At the end of last year, I was absolutely certain that I would be home with Joe and began to form a curriculum. This blog was started. I spent hours, no, H-O-U-R-S on the Internet, talking with friends, worrying, and crying to my husband about what we should do. God bless my husband and his ability to shift so easily (even though this particular trait is often a cause of frustration) because he was/is so willing to decide together what the best option would be. So. Homeschooling it was. I was at peace. It was going to be a fabulous year. We were planning and reading and beginning to find a rhythm.
Then, Joe handed me his yearbook from Pre-K and said, “Mommy. Don’t get mad. But I want to try to go here. You get to go to church, you know. And pray in CLASS.”
“Here” was a Catholic School where I had taught for a year.
“Here” was a place that I knew to be nurturing and faith-filled.
“Here” brought back a whole host of feelings that I had squashed for so long…..
Basically, I left the school to adopt baby number two, but this didn’t come to fruition because our life savings was stolen by a family member in a Ponzi scheme. (This incident in our family is known as “the great deception”. More on that later.) The most important point is that leaving that school continues to be the biggest, most painful regret of my life. But if it can help Joe succeed? Well. We decided that we should at least give it a try.
So now, somehow, it is as if we are coming home again. The warm embraces from fellow teachers, or parents of children whom I taught were so healing. So redemptive. I cannot believe that despite Joe’s quirky ways, anxiousness, and sensory issues, they are willing to work with him. Work with us. Help us through this time in our lives. He is more excited than I have seen him in a while and yet knows the task ahead of him. It is a challenging curriculum and at times the environment might be a little too loud. But he is willing to try, and that in itself is a tremendous improvement.
My prayer for this year, is going to be this, from Philippians 4:6-7
Do not be anxious about anything, but in everything, by prayer and petition, with thanksgiving present your requests to God. And the peace of God, which transcends all understanding, will guard your hearts and minds in Christ Jesus.
I know that once school is back in session, I will feel the lack of his presence in a new and profound way. After all, I was going to get to spend EVERY DAY, ALL DAY with him. I had started to make connections with other wonderful homeschooling mom’s. (And truly, my extroverted self is already thinking about what other people think about this decision. I hear the whispers of "she couldn't do it" or "she didn't have the nerve". How crazy is that?)
But I also have to remember what my job as a mother really is:
I am still giving him roots and wings.
I am still his first and best teacher.
I am still going to nurture and teach and explore.
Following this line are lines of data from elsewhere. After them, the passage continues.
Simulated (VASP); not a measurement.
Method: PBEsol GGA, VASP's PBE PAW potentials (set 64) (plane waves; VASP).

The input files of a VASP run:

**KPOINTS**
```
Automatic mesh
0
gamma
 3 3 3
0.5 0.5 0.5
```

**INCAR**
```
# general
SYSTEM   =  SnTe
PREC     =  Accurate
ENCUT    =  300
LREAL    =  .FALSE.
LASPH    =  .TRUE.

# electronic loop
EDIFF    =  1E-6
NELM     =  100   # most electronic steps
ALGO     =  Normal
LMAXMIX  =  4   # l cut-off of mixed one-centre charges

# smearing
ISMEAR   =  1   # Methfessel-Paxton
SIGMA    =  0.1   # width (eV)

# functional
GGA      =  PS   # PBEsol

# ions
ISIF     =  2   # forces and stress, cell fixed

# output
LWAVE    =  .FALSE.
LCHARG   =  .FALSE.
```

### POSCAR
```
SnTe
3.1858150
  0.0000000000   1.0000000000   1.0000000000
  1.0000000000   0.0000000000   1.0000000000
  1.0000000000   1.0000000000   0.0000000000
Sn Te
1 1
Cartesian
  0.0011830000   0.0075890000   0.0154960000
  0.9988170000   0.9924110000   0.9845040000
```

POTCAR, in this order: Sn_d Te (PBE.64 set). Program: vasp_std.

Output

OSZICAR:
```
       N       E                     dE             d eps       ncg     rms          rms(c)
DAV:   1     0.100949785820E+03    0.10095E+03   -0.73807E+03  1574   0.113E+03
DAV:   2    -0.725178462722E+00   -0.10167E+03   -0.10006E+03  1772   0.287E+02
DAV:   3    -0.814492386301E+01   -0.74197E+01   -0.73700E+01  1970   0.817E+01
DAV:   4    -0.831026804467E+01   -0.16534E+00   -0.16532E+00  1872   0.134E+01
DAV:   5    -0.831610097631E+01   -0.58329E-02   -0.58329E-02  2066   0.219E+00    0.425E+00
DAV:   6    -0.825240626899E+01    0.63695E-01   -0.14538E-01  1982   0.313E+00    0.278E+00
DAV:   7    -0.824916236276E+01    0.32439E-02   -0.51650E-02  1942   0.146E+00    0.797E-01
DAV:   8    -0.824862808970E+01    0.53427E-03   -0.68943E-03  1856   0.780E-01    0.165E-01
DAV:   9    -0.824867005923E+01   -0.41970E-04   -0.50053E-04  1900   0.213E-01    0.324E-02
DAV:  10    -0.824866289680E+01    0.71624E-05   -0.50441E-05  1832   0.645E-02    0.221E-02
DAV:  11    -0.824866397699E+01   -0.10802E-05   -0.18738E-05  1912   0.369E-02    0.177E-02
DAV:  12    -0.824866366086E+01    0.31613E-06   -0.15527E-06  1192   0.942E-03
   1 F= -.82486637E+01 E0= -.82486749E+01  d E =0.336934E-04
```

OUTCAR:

It’s just that the time has changed a little. I do not regret a single moment that I have had with him this summer, and I am ever so grateful for that time. I am also quite aware of how blessed we are to have a whole host of people working with us to help mold and shape this young mind and heart. And if I have realized anything on this journey of motherhood, I need a whole host of others!
So even when earth and hearts shake or especially when I am beginning to be filled with worry, I must remember to do what I tell Joe to do:
Pray about it.
Recognize how glorious it is to be alive.
Remember to give thanks and allow yourself to experience grace.
(And Joe, that chair in the corner, the one that we set for you? It will always be waiting for you to fill it up with your presence. Our "heartroom" that we put in place? Yes, that is still there for you, too.)